I received this book for free from TLC Book Tours in exchange for an honest review. This does not affect my opinion of the book or the content of my review.Before the Rain: A Memoir of Love and Revolution by Luisita López Torregrosa
Published by Houghton Mifflin Harcourt on August 7, 2012
Source: TLC Book Tours
vIn a voice haunting and filled with longing, Before the Rain tells the story of love unexpected, its fragile bounds and subtle perils. As a newspaper editor in the ’80s, Luisita Torregrosa lived her career. Enter Elizabeth, a striking, reserved, and elusive writer with whom Torregrosa falls deeply in love. Their story—irresistible romance, overlapping ambitions, and fragile union—unfolds as the narrative shifts to the Philippines and the fall of Ferdinand Marcos. There, on that beautiful, troubled island, the couple creates a world of their own, while covering political chaos and bloody upheavals. What was effortless abroad becomes less idyllic when they return to the United States, and their ending becomes as surprising and revealing as their beginning. Torregrosa captures the way love transforms those who experience it for an unforgettable, but often too brief, time. This book is distinguished not only by its strong, unique, and conflicted heroines, but also by Torregrosa’s lyrical portrait of the Philippines and the even more exotic heart of intimacy.
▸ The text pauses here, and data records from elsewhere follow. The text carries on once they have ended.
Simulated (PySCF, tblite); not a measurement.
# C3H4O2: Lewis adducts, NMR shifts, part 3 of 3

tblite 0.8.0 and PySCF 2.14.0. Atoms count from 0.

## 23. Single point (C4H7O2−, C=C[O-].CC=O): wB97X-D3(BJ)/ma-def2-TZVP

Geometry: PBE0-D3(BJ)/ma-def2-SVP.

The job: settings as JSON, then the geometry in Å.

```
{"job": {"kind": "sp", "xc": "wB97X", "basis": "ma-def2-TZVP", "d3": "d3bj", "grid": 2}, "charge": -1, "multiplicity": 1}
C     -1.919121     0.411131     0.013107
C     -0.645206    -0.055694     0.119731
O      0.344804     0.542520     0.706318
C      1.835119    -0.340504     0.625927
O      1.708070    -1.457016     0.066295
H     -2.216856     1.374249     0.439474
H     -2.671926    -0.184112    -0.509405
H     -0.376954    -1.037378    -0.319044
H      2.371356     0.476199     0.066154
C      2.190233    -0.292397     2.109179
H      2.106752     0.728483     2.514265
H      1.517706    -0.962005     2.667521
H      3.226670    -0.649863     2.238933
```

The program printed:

First Sentence: “In the years since that first letter came, postmarked New Delhi and written on pale lavender Claridges Hotel stationery, I have begun this story a hundred times, and each time I was afraid.”
Having completed Before the Rain, I find myself with very little to say, a rather rare occurrence for me. Speechlessness, of course, can be the result of many emotions, too fraught by the impact of the tale or too bored to care. Unfortunately, my reactions more closely resemble the latter.
What drew me to this book was both the lgbt element and the historical aspect. Coming into it, I knew practically nothing about the history of the Philippines, and learning about that history as a backdrop for a touching romance sounded like perfection. Having read the last page of this memoir, though, I do not feel that I know much more than I did when I started, other than now knowing a couple of names of political figures.
This autobiography should, more accurately, be subtitled simply A Memoir of Love, as there is little of revolution. The focus lies almost entirely upon the relationship between Luisita and Elizabeth. While that’s fine, the book’s description prepared me for something with a broader scope. History receives only the barest treatment, insomuch as it separated the two lovers, as both are reporters and had to travel to cover various events.
I would expect, though, that I would have a very strong picture of Luisita and Elizabeth in my head, since they are the focus, that I would have a good sense of their bond. Alas, I do not. I feel like Torregrosa keeps the audience at a distance from them. She clues us in on the big events of their romance, but does not let us in on any of the small details that really make a life. For all that she is proudly discussing her lesbian relationship, I found it surprising that we never get any sense of their sexual life at all. For all the talk of their intense passion, only a couple of kisses and hugs are mentioned. This made for a disconnect between what she claimed and what I was actually sensing through her words.
I will say, however, that the writing is incredibly beautiful. Torregrosa composes lovely sentences, and she has a unique flair for language. She puts her sentences together in ways I might never think to, slightly strangely, and coaxes a new and different beauty out of them.
For me, this memoir was vastly disappointing, but lovers of language largely for its own sake might find this more interesting than I did. I, personally, hoped to learn more about the author in reading a memoir, but left it with very little sense of Luisita herself.
“Elizabeth, who readily saw the things in me that were so much a part of her, too, had touched that sense of aloneness in me, had been drawn to it. I was dark and fierce and had a face of shadows and moods, a face that to her seemed ageless. I was the very thing that she wanted to avoid—chaos, intensity, a fall from grace. I was writing, passion, books, long drinks in the night.”